This is almost certainly an attempt to sneak supplies into Ambon, and the Betties are refusing to do anything about it so we will send a pair of Fubukis to investigate.




Speaking of Betties refusing to do anything, no attacks have been launched on Darwin yet. I had been putting this down to weather, because no sweeps had gone in either, but on checking just now i see the Zeros were set to training sweep :v:

Since it seems the Betties are getting hung up on naval attacks they aren’t launching I put them on airfield attack as their primary and fix the Zero issues.




This is the cripple you can see in the screenshot. She’s been stuck here since the “bombardment” of Darwin, maybe she’ll make it back eventually.

Zurai
Feb 13, 2012


Wait -- I haven't even voted in this game yet!

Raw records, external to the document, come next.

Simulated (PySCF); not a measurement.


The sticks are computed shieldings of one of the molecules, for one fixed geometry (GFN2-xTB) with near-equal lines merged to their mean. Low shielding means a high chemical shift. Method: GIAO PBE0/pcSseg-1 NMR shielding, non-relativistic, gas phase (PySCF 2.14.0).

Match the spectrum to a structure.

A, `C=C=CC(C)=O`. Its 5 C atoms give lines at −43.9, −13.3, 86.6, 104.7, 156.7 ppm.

I am incredibly impressed that Umikaze is still above water a day later. She's just waiting for a wave to bump into her to capsize or just plain sink her.

aphid_licker
Jan 7, 2009


Go Umikaze! You can do it!

What's your estimate for the Colombo attacks? You said that it's a high-capacity shipyard, so damaged ships have pretty good odds, but all those fires+heavy damages we've seen reported must've sunk something

orangelex44
Oct 11, 2012

Definition of orange:

Any of a group of colors that are between red and yellow in hue. Middle English, from Anglo-French, from Old Occitan, from Arabic, from Persian, from Sanskrit.

Definition of lex:

Law. Latin.

aphid_licker posted:

Go Umikaze! You can do it!

What's your estimate for the Colombo attacks? You said that it's a high-capacity shipyard, so damaged ships have pretty good odds, but all those fires+heavy damages we've seen reported must've sunk something

IIRC you can actually make a decent estimate based off of point gains (even if the log won't tell you explicitly)... and he hasn't gained a whole lot there either. More than zero, but it's almost certainly less than a dozen ships.

Pharnakes
Aug 14, 2009
Stuff has certainly been going down, but exactly what, your guess is as good as mine. All we can say is that it isn't much, and that is bad.

Grumio
Sep 20, 2001

in culina est
You have been shockingly unlucky in the last few weeks

aphid_licker
Jan 7, 2009


Aw that's a bummer.

Pharnakes
Aug 14, 2009



I-2 misses what is probably an ASW TF but escapes detection.




I-17 has reached her patol zone near Karachi, but is given a very rude welcome by Griffin.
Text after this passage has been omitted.